The latter body was the outgrowth of a convention held in Pittsburg in 1881, but it did not adopt its final name until 1886. Its purpose was to group labor organizations of all kinds, leaving the government of each affiliated body with the body itself. Each of the members of the Federation is composed of workers in a given trade or industry, like the International Typographical Union, the United Mine Workers, and many others. The annual convention is composed of delegates from the constituent societies. The growth of the organization was rapid and continuous. Coincidently with the expansion of the Knights of Labor and the growth of the American Federation came the great development of the labor press. Professor Ely estimated late in the eighties that possibly five hundred newspapers were devoted to the needs of the labor movement. The numerous farmers' organizations, typified by the Patrons of Husbandry, are other examples of the growing tendency toward cohesion among the less powerful classes. Indeed, the Grange originated only a year earlier than the Knights of Labor, and like it was a secret order.

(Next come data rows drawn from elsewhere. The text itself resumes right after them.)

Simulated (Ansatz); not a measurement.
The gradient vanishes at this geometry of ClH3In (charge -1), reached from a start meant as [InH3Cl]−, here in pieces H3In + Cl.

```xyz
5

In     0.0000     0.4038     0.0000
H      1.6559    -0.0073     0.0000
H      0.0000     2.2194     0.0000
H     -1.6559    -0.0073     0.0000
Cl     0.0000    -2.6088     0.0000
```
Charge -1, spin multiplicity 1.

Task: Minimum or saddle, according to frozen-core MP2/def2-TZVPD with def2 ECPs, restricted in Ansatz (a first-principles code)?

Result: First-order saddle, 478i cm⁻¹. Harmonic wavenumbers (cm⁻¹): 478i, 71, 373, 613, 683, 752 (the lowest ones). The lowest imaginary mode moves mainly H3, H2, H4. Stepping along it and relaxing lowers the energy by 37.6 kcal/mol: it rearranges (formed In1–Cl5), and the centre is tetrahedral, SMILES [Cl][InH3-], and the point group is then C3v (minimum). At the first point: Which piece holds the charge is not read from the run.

The wage earners, then, were rapidly becoming class-conscious. They had found conditions which seemed to them intolerable, had formed organizations on a national scale and had drawn up a definite program of principles and reforms. The exact grievances which inspired the Knights, the Federation and other less important organizations are therefore of immediate importance.

In order to secure for the wage earner a sufficient money return for his work, and sufficient leisure for the education of his intellectual and religious faculties, and to enable him to understand and perform his duties as a citizen, the Knights demanded the establishment of bureaus of labor for the collection of information; the reservation of the public lands for actual settlers; the abrogation of laws that did not bear equally on capital and labor; the adoption of measures for the health and safety of the working classes; indemnity for injuries due to the lack of proper safeguards; the recognition of the incorporation of labor unions; laws compelling corporations to pay laborers weekly; arbitration in labor disputes; and the prohibition of child labor. The Knights of Labor also favored state ownership of telegraphs and railroads, as well as an eight hour working day. The purposes of the American Federation scarcely differed from this program, although its methods and its form of organization were quite distinct.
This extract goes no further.